Apple sends another cease-and-desist over 'App Store'

Amahi, a company that offers home server software, says it doesn't have the resources to dispute Apple's "heavy handed move" and asks users to help rename its app marketplace.

Don Reisinger
CNET contributor Don Reisinger is a technology columnist who has covered everything from HDTVs to computers to Flowbee Haircut Systems. Besides his work with CNET, Don's work has been featured in a variety of other publications including PC World and a host of Ziff-Davis publications.
Don Reisinger
3 min read
Amahi needs to change its App Store name.
Amahi will rename its App Store. Amahi

Apple has reportedly sent a cease-and-desist letter to Amahi over its use of the term "App Store."

Amahi offers home server software for those who want to store and share content across their personal network. The company also has an application marketplace where users can download apps to extend the use of its software.

A member of the Amahi team published a letter that he claimed was sent to the software developer by Apple lawyers, saying that Amahi's use of "App Store" was in violation of the iPhone maker's trademark.

"It has recently come to our attention that Amahi is using the title 'App Store' for a tab on its Web site," Apple's lawyers wrote in the letter. "Amahi's use of the title 'App Store' improperly incorporates Apple's App Store mark in its entirety, and as such, is likely to confuse consumers into thinking that Amahi is offering Apple's App Store service to its customers, or is otherwise authorized by or associated with Apple, when of course, it is not."

The letter requests Amahi discontinue its use of the term App Store and "agree to refrain from such uses in the future."

For its part, Amahi said that it was in "shock" when it received the letter and that due to Apple's "heavy handed move" and its belief that it's "literally nothing next to Apple," it won't be able to fight the claim. Instead, the company is holding a contest for users to rename its application marketplace.

"We'd like it if you submit your suggestion for a term to use for Amahi's store area, in every language on the surface of the earth, except of course using the term 'app store,'" Amahi wrote on its blog.

Amahi's troubles with Apple are the latest chapter in the ongoing saga of whether or not Apple can stake claim to the App Store name.
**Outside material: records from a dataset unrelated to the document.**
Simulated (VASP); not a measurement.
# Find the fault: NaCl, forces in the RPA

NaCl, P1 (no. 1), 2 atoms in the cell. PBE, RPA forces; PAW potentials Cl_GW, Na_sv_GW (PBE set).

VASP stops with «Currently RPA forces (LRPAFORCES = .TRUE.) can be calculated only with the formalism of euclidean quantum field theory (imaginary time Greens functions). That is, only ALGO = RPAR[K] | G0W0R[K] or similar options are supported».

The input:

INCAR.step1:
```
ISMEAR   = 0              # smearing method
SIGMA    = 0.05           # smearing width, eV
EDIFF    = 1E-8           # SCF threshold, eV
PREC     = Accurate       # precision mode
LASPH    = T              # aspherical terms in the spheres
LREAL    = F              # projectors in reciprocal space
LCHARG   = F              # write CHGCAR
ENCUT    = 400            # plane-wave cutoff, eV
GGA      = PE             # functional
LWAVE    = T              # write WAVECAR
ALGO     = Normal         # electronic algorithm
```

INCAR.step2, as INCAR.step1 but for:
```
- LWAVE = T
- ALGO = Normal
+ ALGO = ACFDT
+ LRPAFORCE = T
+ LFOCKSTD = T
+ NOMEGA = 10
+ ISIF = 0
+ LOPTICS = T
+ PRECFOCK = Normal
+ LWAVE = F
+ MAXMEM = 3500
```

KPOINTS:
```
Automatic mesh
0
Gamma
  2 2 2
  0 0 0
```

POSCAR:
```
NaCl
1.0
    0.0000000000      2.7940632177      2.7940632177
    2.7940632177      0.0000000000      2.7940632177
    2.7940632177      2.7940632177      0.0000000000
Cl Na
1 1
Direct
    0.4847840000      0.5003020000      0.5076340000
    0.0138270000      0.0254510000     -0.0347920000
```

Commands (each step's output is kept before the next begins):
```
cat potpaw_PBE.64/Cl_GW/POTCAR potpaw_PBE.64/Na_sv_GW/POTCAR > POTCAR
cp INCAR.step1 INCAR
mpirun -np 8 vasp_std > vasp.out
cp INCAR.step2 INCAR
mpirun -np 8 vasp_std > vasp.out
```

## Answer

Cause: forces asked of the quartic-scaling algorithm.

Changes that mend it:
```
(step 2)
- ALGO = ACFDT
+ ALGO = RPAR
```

In January, Microsoft filed a motion with the U.S. Patent and Trademark Office (U.S. PTO), saying that "App Store" is too generic for any company to hold a trademark. Apple responded in February, saying that App Store is no more generic than Microsoft's own Windows trademark.

"Microsoft, missing the forest for the trees, does not base its motion on a comprehensive evaluation of how the relevant public understands the term App Store as a whole," Apple said in its own filing with the U.S. PTO.

But it wasn't only Microsoft that Apple took issue with. In March, the company sued Amazon over the online retailer's use of "App Store." In a countersuit, Amazon argued that Apple's use of the term "App Store" was too generic, and called on the U.S. District Court for the Northern District of California to throw the case out.

Though that battle is still being waged, just yesterday U.S. District Judge Phyllis Hamilton said that she will "probably" dismiss Apple's claims against Amazon, telling the company that she was "troubled by the showing that you've made so far."

Apple's battles haven't only been with big companies as of late. Also in March, Apple sent a cease-and-desist letter to adult applications marketplace MiKandi. That company, which serves up x-rated applications, was forced to change its offering's name from "app store" to "app market."